With these considerations in mind, Hussein eventually decided to depart from the source material and create an original game, albeit one heavily influenced by Mesopotamian art. “I didn’t want to give myself too much liberty, I was very worried about doing things like that. So very quickly I decided, you know what, I’ll give myself the freedom of making a game without having to worry about being dishonest to the story.” The shift of direction proved invigorating for Hussein’s small team. “We said, you know what, let’s just forget about this story. Let’s just do whatever monsters we want. And then once I said that, I just got the most beautiful art I can think of from that artist – the creativity, the animation, it’s fantastic.”

The game as it exists on Hussein’s hard drive today has the working title “Kingdom of Death”. It’s a 2D platform adventure with a musclebound, sword-wielding hero, a vast menagerie of monsters and intricate, cavernous environments. It takes inspiration from a multitude of non-Mesopotamian sources, including Shadow of the Beast, Zelda and David Joiner’s 1987 RPG Fairy Tale Adventure, and is “more free, more open” than the Gilgamesh narrative, with puzzles that pull you deeper into the setting.

The puzzles are linked to cuneiform inscriptions on background surfaces (fortunately for the non-Assyriologists among us, the game provides English subtitles). “In one place, it tells you even the darkest places could give you a hint about something. What does that mean? Okay, so I need probably to go to some dark place and light it up. Where do I get the light? You have to think about it. it’s an adventure game – when I grew up, I used to play games like that all the time.” Hussein’s account of the game’s opening section puts me a little in mind of the open-ended boss structure of the Dark Souls games. “There’s five big bosses in this level you have to fight who hold the entrance to the Kingdom of Death, or something like that, ” he says. “We didn’t put it directly in words, but the theme is that you are in the underworld and trying to get out. We tried to make it a bit more abstract. It’s up to you to imagine what’s going on.”

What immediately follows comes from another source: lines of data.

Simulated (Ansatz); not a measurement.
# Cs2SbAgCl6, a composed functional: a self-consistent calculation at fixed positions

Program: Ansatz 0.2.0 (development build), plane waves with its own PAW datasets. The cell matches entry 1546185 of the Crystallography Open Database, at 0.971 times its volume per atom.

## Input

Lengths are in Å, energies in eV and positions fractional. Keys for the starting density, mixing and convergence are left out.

If Kingdom of Death is a more “generic” game, in Hussein’s words, it still channels something of the Gilgamesh epic’s atmosphere of horror and desperation. One of the Kingdom of Death’s guardians, a dragon, is defended by his own offspring. “You’ll fight the sons and they’ll both get killed. And then the boss comes in. And although he’s supposed to be your enemy, he’s still a creature and he still has emotions. He’s terrified by the death of his sons. He gets really angry and sad at the same time.”

Beyond the underworld’s threshold, there were plans for a magnificent temple environment, decorated with enthroned statues and carved lion’s heads exuding rivers of gold. But this, alas, was not to be. “The project took much longer than I wanted it to take and by the time there was a fully playable level, the Amiga platform was dead and the prospect of publishing the game was fading out,” Hussein says. “At the time PS1 was just out and seeing the 3D graphics of Tekken made it clear that while I’ve been stuck in my cave making this game, the world [has] moved on and the Amiga is no more.”

Hussein left Iraq after graduating university, teaming up with his old friend Rabah Shihab to found the award-winning Dubai-based multimedia consultancy Cosmos Software in 1997. In the decades since he has racked up credits at game developers across the globe, including EA, Relic Entertainment and Slant Six, and is currently working with Klei Entertainment in Vancouver on a port of Don’t Starve.

He still entertains hopes of completing the Kingdom of Death project, though he cautions that it would need to be reworked to suit prevailing standards of difficulty and accessibility. “I just fired the game up on an Amiga emulator on my Mac, and played in God mode, and it still took me about two hours to finish. It was freaking hard!” But in general, Hussein feels that his days as a designer – and a player – are behind him. “I was a gamer on Amiga and MSX, and once Amiga was gone I never played games at all. Although I’ve been working in the games industry for 35 years or so right now, my work was always very technical, very close to the metal. I’ve been a consultant since 2008, working freelance contracts, I’ve never worked full-time for any company since then. And I when I take a contract, the first thing I do is tell them I don’t want to be involved in gameplay. Tell me what the game’s about, show me the the technology. I’ll understand.”

The exception is Hussein’s part-time passion project Impulse GP, a WipEout-esque hoverbike racer with ecological themes, which released on iPhone 5 in 2015 to much acclaim. Created over four years, the game is a technological masterpiece, made from scratch with no third party components and running at 60 frames a second. It certainly reflects the ingenuity and dedication Hussein displayed as a rookie programmer in Baghdad, with a custom-made “Trackmaster” course editor that allows for speedy design and testing. “I had designers and artists just bringing their art from Maya or any other application that makes 3D objects and importing them into this tool, and then start just paving their track along the line – they just draw the line and the track goes on, they can twist it and do everything in a very easy way. You can basically design a whole track within a couple hours, with all the environment around it and everything, and you can actually play the game in Trackmaster while you design it.”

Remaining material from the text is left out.